"You shall know the truth, and the truth shall make you odd." ~Flannery O'Connor

Thursday, November 03, 2005

The burka and the bikini

Not coincidentally, the theme of this post explains why I've chosen not to display images of those notorious female garments. I had thought about doing so until I realized that, by depicting the sins involved, I'd be encouraging them. And what are those sins?

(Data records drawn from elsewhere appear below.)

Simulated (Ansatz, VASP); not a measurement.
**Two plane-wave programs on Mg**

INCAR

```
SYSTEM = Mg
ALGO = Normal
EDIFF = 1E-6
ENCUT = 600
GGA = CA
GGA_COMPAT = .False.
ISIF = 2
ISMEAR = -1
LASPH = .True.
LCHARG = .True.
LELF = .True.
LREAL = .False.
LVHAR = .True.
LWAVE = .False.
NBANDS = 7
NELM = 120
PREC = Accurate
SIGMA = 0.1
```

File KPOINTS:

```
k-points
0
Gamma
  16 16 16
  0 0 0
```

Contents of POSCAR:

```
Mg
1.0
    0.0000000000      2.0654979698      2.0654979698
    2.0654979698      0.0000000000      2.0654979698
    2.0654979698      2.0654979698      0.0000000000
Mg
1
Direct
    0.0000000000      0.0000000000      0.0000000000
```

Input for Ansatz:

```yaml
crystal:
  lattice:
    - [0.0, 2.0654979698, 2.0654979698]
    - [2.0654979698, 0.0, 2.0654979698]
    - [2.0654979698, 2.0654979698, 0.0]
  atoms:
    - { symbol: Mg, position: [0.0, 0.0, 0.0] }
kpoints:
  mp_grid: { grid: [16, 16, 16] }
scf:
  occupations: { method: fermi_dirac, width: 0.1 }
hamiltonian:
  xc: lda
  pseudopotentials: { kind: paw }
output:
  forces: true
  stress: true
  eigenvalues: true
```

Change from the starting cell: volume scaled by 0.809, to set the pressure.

As Old Oligarch points out (hat tip to Jeff Miller for citing it on his own better-known blog):
The burqa and the bikini are polar extremes of the same fundamental error. Both styles of clothing deny the human dignity of the wearer. Virtue is a mean between the extremes. The modest woman, the woman with self-respect, wears neither the ostentatious bikini nor the humiliating burqa. Both the bikini and the burqa deny our Christian belief in the equal spiritual dignity of man and woman. Both manners of dress encourage onlookers to view the woman as subordinate to men in one way or another.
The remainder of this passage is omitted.